Every so often an album comes along that makes you smile. It makes you smile because it reminds you that there is hope in a dark world, a light at the end of the scary tunnel and a comforting arm around your shivering shoulder. 'Under Summer Sun' tries very hard to be THAT album. After nearly eight years of life as an independent, US singer songwriter Matt Wertz has made an unsteady leap to a major label. Curiously the album is a collection of previously released songs plus a few extras. If you don't know the back catalogue, you would not know the old songs from the new - such is the blend of styles and sounds. Even though everything fits together, at times this feels like an anthology of songs and not a free-flowing piece of work. But Matt Wertz is at home writing small punchy breezy pop rather than huge rumbling epics, and this style is present throughout.

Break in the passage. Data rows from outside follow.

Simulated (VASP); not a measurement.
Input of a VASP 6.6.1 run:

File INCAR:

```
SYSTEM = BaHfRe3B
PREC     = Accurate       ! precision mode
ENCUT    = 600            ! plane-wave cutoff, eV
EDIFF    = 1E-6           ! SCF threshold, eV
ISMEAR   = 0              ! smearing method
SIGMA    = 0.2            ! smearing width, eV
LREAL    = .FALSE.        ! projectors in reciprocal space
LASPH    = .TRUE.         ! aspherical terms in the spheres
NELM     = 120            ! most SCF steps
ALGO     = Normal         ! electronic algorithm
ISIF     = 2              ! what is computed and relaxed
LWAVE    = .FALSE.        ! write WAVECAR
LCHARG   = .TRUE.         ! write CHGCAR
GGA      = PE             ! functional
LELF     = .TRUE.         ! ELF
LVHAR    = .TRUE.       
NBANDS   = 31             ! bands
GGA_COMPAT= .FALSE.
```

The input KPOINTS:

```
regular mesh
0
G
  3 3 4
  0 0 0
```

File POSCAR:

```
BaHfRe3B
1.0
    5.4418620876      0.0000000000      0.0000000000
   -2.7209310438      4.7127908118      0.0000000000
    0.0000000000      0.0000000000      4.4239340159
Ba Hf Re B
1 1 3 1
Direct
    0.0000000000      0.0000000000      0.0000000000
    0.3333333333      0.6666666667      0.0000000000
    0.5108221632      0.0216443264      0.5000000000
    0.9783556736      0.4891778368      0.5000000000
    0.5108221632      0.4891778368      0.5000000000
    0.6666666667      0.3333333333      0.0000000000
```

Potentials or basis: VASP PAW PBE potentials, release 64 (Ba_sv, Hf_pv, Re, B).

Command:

The highlights of 'Under Summer Sun' are undoubtedly the more upbeat songs. Opener 'Everything's Right' is wonderful bouncy guitar pop enhanced with distant electronica. The simple joyous chorus is perfect. Even a blast of busy banjo late on is a toe-tapping moment. 'Carolina' kicks off with hillbilly guitars and transforms into a comfortable slice of country-pop. It sounds very like early Ryan Adams. Likewise 'Marianne', a more acoustic offering has the same effect with added guitar break. A vocal montage breaks things up before a solid ending. The title track (of sorts) 'Summer Sun' is more funky; an upbeat love song complete with big drums and cheesy chord changes. These songs all have the desired effect - that warm fuzzy feeling that music can be as deep and meaningful as it is empty-headed. The key is finding the balance. 'Red Meets Blue' does this well and gets by thanks to a guitar and keyboard melody, especially at the end.
The few problem areas arise when Wertz strays from his boundaries. There are no real bad moments that make you demand a return to the goodness - things simply get too safe and predictable. The songs are too short to get truly mind-numbingly boring and tedious. The jazz-funk 'The Way I Feel' almost works but the vocals get rough and dirty. Elsewhere Wertz has a magnificent voice. Then there are too many handclaps and too much ending. '5:19' is too light and airy, a middle of the road take on Michael Bublé with a chorus that never gives the lift it promises. One of the worse moments is the slack and obvious 'Keep Faith' summed up by the lyrics: "When the days drag on and you're barely breathing..."; it echoes the slow lazy guitars, handclaps and harmonies. It is too nice. The late organ gives a lift but it is too little too late.
There are a few interesting attempts at something different. 'I Will Not Take My Love Away' is a gorgeous hymn; a prayer with a simple arrangement. The delicate 'Waiting' is also good but would benefit from being much longer. "I'm the only one here growing old...growing old but not quite growing up" is a great line but the song never lives up to early potential, choosing not to build up but to drift away. Closing song 'Back In June' could be good, with a pleasant duet for lead vocals but it never gets going. And 'With You, Tonight' suffers terribly from overuse; a big dumb chorus creeps up on you and then explodes with a fizzle, like a wet firework. The boring guitars are more prominent than some of the more subtle arrangements.
Wertz says in his biography: "I love being independent...If I succeed or fail, it's not based upon someone else's decisions, but my own. I like the freedom and ownership that comes from keeping things small and in-house". A move to a major label can be a big deal, or it can be as if nothing has changed. Given that so much of 'Under Summer Sun' is recycled, this is obviously a promotional record designed to bring in new fans while trying not to cheat current loyal supporters. It is unclear if the latter has been achieved. This means that for Wertz, and for now, his important major label debut is not 'Under Summer Sun', but his next album.